Dáil debates

Wednesday, 8 April 2009

Financial Resolution No. 11: General (Resumed).

 

12:00 pm

Photo of Pat RabbittePat Rabbitte (Dublin South West, Labour)

The €150 million for public transport is gone. There is nothing in it about bulbs, carrots or parsnips, so where are the fingerprints? Then it dawned on me that the Deputy was referring to the delivery of Dáil reform. That is where Deputy Gormley is now taking shelter, as he hid from the photograph of the Cabinet press conference yesterday. He is responsible for Dáil reform, but when one examines it one must ask where it is. In yesterday's budget there was a list of severe cuts for Deputies, which are necessary given the current state of the country and the necessity to provide a lead. It includes cutting pensions for former Ministers, but how is that Dáil reform? The only element of Dáil reform listed concerns the committees, but the Minister for Finance said the Oireachtas Commission would deal with them. The committees are creatures of the Taoiseach, not of the Oireachtas Commission, so I do not know where Dáil reform is set out in this package.

I find it hard to stomach the Minister, Deputy Gormley, lecturing us on the cuts that should be made. Ever since the media started the campaign about add-ons created by the former Taoiseach, Deputy Bertie Ahern, the Minister, Deputy Gormley - since his speech in Dundalk and a half a dozen times since - has chosen to lecture the House on how he is going to clean up Dodge City. I find it interesting because he negotiated the formation of the Government with Deputy Bertie Ahern, who is the author of all the add-ons. I do not suppose anybody is arguing about the benchmarking of ordinary Deputies to principal officers in terms of salaries but Deputy Bertie Ahern's add-ons caused the media begrudgery and outcry.

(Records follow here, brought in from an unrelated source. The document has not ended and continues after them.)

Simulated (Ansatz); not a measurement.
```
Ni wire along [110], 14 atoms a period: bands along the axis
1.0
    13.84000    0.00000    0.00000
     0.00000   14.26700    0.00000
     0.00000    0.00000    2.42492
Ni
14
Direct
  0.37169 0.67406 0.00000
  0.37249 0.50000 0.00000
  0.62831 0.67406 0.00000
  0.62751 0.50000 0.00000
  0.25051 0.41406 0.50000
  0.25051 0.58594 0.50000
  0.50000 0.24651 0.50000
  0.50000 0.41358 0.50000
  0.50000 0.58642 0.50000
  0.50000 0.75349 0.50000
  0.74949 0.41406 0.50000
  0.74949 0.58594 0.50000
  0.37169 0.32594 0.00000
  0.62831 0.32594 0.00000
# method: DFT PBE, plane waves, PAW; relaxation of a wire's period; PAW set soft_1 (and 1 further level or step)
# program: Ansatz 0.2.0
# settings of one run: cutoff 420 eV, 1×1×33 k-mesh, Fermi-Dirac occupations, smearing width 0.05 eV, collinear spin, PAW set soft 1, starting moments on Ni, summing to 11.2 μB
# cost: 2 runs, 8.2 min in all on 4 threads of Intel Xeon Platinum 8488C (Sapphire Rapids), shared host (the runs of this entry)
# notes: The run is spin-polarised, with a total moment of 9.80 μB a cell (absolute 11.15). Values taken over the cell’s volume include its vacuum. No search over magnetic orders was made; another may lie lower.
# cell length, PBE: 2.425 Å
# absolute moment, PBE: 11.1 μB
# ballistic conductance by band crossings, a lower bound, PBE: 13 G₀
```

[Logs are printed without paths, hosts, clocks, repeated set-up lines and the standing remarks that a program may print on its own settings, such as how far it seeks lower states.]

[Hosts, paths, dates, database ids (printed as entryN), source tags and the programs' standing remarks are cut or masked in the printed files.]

What did Deputy Gormley say when he met Deputy Bertie Ahern to negotiate the formation of the Government? Did he ask how many committee chairs and Ministers of State he could have? Did he object at that time to any of these issues? He did not. He also asked that two Green Party Senators be appointed. Did he effect any changes in the stipend for these positions? Deputy Gogarty, who is a committee chairman, created an event of considerable moment when the news came from the Green Party conference that he was going to resign as party spokesperson on education. I did not know there was a party spokesperson on education in the Green Party and I certainly did not know that it was Deputy Gogarty. The remarkable thing, however, is that he did not forego the €20,000 stipend that came with his committee chairmanship. Some Deputies say, "Deputy Gogarty is a nice fellow, slightly eccentric. He rolls around on the floor at public meetings and asks Senator Frances Fitzgerald to tickle his belly, and people give him some indulgence for this". I do not believe he is daft, rather he is the biggest actor in this House. He has been getting away with it.

If one wants to go back a little further, what about the Minister of State, Deputy Sargent? I have read newspaper articles recently arguing that the reason for this country's casual acquaintance with ethics is its Catholic ethos and concepts such as the firm purpose of amendment. While the Minister of State is not a member of the majority faith, he is more Jesuitical than those who adhere to it. This is the man who said he would not lead the Green Party into government with Fianna Fáil. Although he did not do so, he got the Minister, Deputy Gormley, to lead his party into government, while he went in the back door and re-emerged as the Minister of State with responsibility for parsnips and organic tomatoes. That is the record of the Minister of State, Deputy Sargent.

The Minister, Deputy Gormley, has a decision to make if he wants to take the moral high ground. What will he do on the decision not to pay the Christmas bonus? He will have an opportunity to vote in the House on the few bob that is paid to social welfare recipients to make Christmas possible for them. We will see what the man who arranged with his predecessor, the Minister of State, Deputy Dick Roche, to make the decision on the M3 on the day before he entered government, does now on the Christmas bonus.

What is the biggest decision this Government has made since it came into office? Without doubt, it was the €440 billion underwriting of the reckless behaviour of untruthful bankers. Where was the Minister, Deputy Gormley? He was asleep in bed with his telephone switched off. A garda had to wake him up to tell him the two Brians had been up all night and had mortgaged the future of the country to save the banking system and, as the Taoiseach would have it and I do not question his motivation, to save the economy. It was a Monday night and the Minister had given instructions that his bicycle clips and helmet be left out for the following morning because when the cameras are present for Cabinet meetings it is important that he cycles to work, even though two Garda cars, one carrying the Minister's lunch box of Ryvita and tomato, follow him as he does so. The Minister had to be raised early that morning because he could not be found when the time came to make his decision.

A party that does not stand for anything will stand for nothing. That is the position the Green Party has arrived at and we will see now what its Deputies do on the Christmas bonus and other matters. For too long, the party has been flying beneath the radar. It is so preoccupied with saving the planet and other loftier issues that it has nothing to do with the state of the economy. We will see what it does but its performance until now has been lamentable.

I note the Minister of State, Deputy Sargent, has let the Taoiseach know that he is available to switch to another ministry. At this time of depression, that news must give the country a bit of a lift.